24  Linear Least Squares

24.1 The question

“If I know how long a pregnancy is, how well can I predict birth weight?”

Correlation (Chapter 7) told us whether two variables are related. Least squares tells us how — by fitting the best straight line through the data.


24.2 The least squares fit

We want a line \hat{y} = \alpha + \beta x that best fits the data. “Best” means minimising the sum of squared errors:

\text{SSE} \;=\; \sum_{i=1}^n (y_i - \hat{y}_i)^2 \;=\; \sum_{i=1}^n (y_i - \alpha - \beta x_i)^2

Why squared? Squaring penalises large errors more than small ones, and produces a smooth function we can minimise analytically.

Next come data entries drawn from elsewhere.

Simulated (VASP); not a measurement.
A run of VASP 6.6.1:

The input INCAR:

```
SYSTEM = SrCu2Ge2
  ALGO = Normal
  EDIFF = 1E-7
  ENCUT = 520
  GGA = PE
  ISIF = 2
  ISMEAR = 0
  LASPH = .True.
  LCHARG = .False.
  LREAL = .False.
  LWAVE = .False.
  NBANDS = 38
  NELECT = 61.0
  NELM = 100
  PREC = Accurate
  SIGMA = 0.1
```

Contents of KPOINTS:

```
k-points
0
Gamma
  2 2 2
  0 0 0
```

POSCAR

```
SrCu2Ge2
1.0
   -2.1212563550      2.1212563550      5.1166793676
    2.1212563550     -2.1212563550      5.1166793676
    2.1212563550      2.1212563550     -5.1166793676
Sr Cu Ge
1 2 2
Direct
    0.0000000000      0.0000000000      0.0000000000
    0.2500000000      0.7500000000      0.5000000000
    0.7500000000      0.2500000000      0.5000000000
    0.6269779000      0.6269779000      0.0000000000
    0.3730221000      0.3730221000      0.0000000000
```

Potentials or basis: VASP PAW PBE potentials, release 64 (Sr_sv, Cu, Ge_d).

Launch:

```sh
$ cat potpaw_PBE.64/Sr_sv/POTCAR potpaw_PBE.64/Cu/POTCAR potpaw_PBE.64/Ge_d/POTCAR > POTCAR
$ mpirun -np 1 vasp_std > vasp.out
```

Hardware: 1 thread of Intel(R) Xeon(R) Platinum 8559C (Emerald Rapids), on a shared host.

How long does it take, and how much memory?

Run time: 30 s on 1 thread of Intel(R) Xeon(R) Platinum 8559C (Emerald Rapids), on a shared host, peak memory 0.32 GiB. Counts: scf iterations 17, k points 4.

Setting derivatives to zero gives the normal equations:

\hat{\beta} \;=\; \frac{\operatorname{Cov}(X, Y)}{\operatorname{Var}(X)} \;=\; r \cdot \frac{\sigma_Y}{\sigma_X}, \qquad \hat{\alpha} \;=\; \bar{y} - \hat{\beta}\bar{x}

The line always passes through (\bar{x}, \bar{y}).


24.3 Fit on NSFG

import sys, os
import numpy as np
import matplotlib.pyplot as plt
from scipy import stats

sys.path.insert(0, os.path.dirname(os.path.abspath("__file__")) or ".")
from _nsfg import load_groups, COLORS

live, _, _ = load_groups()

df = live[["prglngth", "totalwgt_lb"]].dropna()
df = df[(df["totalwgt_lb"] > 0) & (df["totalwgt_lb"] < 20)]
df = df[(df["prglngth"] >= 27) & (df["prglngth"] <= 44)]
x = df["prglngth"].values.astype(float)
y = df["totalwgt_lb"].values.astype(float)


def least_squares(x, y):
    cov_xy = np.mean((x - x.mean()) * (y - y.mean()))
    var_x  = np.mean((x - x.mean()) ** 2)
    beta  = cov_xy / var_x
    alpha = y.mean() - beta * x.mean()
    return alpha, beta


alpha, beta = least_squares(x, y)
print(f"Intercept α : {alpha:.4f} lbs (predicted weight at week 0 — extrapolation)")
print(f"Slope β     : {beta:.4f} lbs per week")
print(f"Each additional week adds {beta:.3f} lbs")
print(f"At 39 weeks : {alpha + beta * 39:.3f} lbs")
Intercept α : -3.2386 lbs (predicted weight at week 0 — extrapolation)
Slope β     : 0.2733 lbs per week
Each additional week adds 0.273 lbs
At 39 weeks : 7.418 lbs

24.4 Residuals and R^2

A residual is the difference between observed and predicted:

e_i \;=\; y_i - \hat{y}_i

A good fit has residuals that:

  1. Centre on zero (no systematic bias)
  2. Are roughly normal (for inference to work)
  3. Have constant variance across x (homoscedasticity)
  4. Show no pattern when plotted against x (otherwise the relationship is nonlinear)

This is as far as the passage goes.